India bets on Modi touch to reform infrastructure PPP drive

India`s new government is betting on Prime Minister Narendra Modi to replicate his relative success with regional infrastructure projects to ensure fewer public-private partnerships (PPP) stall for want of land.

India`s new government is betting on Prime Minister Narendra Modi to replicate his relative success with regional infrastructure projects to ensure fewer public-private partnerships (PPP) stall for want of land.

The government wants private companies to contribute half of a $1 trillion investment target over five years to 2017 to alleviate clogged-up roads and end electricity blackouts.

But PPP contracts are often signed before specifying how much land authorities need to acquire by when. Difficulties moving occupiers has caused delays and prompted banks to cut credit lines, leaving scores of projects in limbo and deterring new investment.

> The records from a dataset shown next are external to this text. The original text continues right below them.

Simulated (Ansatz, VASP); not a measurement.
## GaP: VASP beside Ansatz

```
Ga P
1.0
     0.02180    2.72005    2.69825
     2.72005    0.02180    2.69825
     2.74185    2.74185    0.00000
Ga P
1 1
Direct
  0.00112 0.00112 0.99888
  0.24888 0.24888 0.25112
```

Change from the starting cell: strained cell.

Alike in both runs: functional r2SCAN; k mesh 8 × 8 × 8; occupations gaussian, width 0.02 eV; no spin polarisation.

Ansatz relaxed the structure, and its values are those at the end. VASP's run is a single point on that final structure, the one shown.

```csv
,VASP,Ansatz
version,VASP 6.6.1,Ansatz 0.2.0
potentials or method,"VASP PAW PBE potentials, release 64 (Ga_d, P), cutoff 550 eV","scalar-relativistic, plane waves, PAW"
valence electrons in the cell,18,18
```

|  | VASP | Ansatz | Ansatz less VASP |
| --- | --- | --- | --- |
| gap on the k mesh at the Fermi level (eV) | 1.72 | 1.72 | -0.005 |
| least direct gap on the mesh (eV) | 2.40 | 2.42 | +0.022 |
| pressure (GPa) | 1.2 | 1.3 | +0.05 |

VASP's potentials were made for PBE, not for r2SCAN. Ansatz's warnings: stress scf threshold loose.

"There is so much negativity around PPPs," said PPP expert Abhaya Krishna Agarwal at consultancy EY in New Delhi. "The new government needs to do a lot differently."

Transport minister Nitin Gadkari last month said one solution is to acquire 80 percent of land for road projects before inviting private participation. To push through that and other reforms, the two-month-old government is banking on a premier who was elected in India`s biggest landslide win in 30 years.

Modi came to power after cutting the number of approvals needed for road projects in Gujarat, making it easier for investors to build dozens of new highways. He also restructured utilities to make Gujarat India`s only state with almost universal 24 hour electricity.

But Gujarat`s former chief minister also has experience of a PPP going awry. A $4 billion power station in his home state almost closed last year because of a dispute over electricity prices.

WEAKNESSES

The Modi government will address such "weaknesses" through a new body tasked with resolving "the rigidities" of existing contracts, Minister of Finance Arun Jaitley said in his budget speech.

Road-building is particularly prone to PPP weaknesses. At least 600 billion rupees ($10 billion) worth of projects is unfinished, primarily because of difficulty obtaining the required land to lay, lengthen or widen roads.

One such casualty is the project to re-lay the Delhi-Jaipur "Pink City Expressway" and widen it to six lanes from four.

Three years after its scheduled completion and the inability to buy adjacent land has reduced the 225 kilometre road in places to one lane. Traffic is forced to take detours down single-lane service tracks into which houses, temples and even rubbish dumps jut.

While contractors and authorities blamed each other, banks cut funding preventing more land from being bought.

"We have had the pre-cast girders completed for every one of the (road`s) bridges sitting in our factory for years," said Shashank Shekar, a senior manager at Pink City Expressway Pvt. Ltd which is overseeing the entire project. "We can`t finish until we get the land."

Shekar said he would want "100 percent of land" before starting another highway, rather than the transport minister`s four-fifths pledge.

The National Highways Authority of India did not respond to requests for comment about the road.

EXPANSION

Such cases could deter private participation in future projects at a time when the Modi government not only wants to reform PPPs, but expand them to cover sectors such as railways, gas grids and waste-and-water treatment.

The PPP drive is welcome but tweaking contracts to make them more flexible for renegotiation, and to ensure land is bought beforehand, will not be enough to pull in investors quickly, said R. Shankar Raman, chief financial officer at Larsen & Toubro Ltd, one of India`s biggest industrial houses.

Analysts said the government will likely miss its 2017 infrastructure investment target, though it is not clear by how much nor what the percentage will be from private sources.

Private investors in the past few years have provided less than a quarter of capital for new infrastructure projects, instead focusing on repaying debt during a period of economic downturn, estimates EY`s Agarwal.

"For PPPs to work, the private sector will have to come back to health," said L&T`s Shankar, "Which it hasn`t."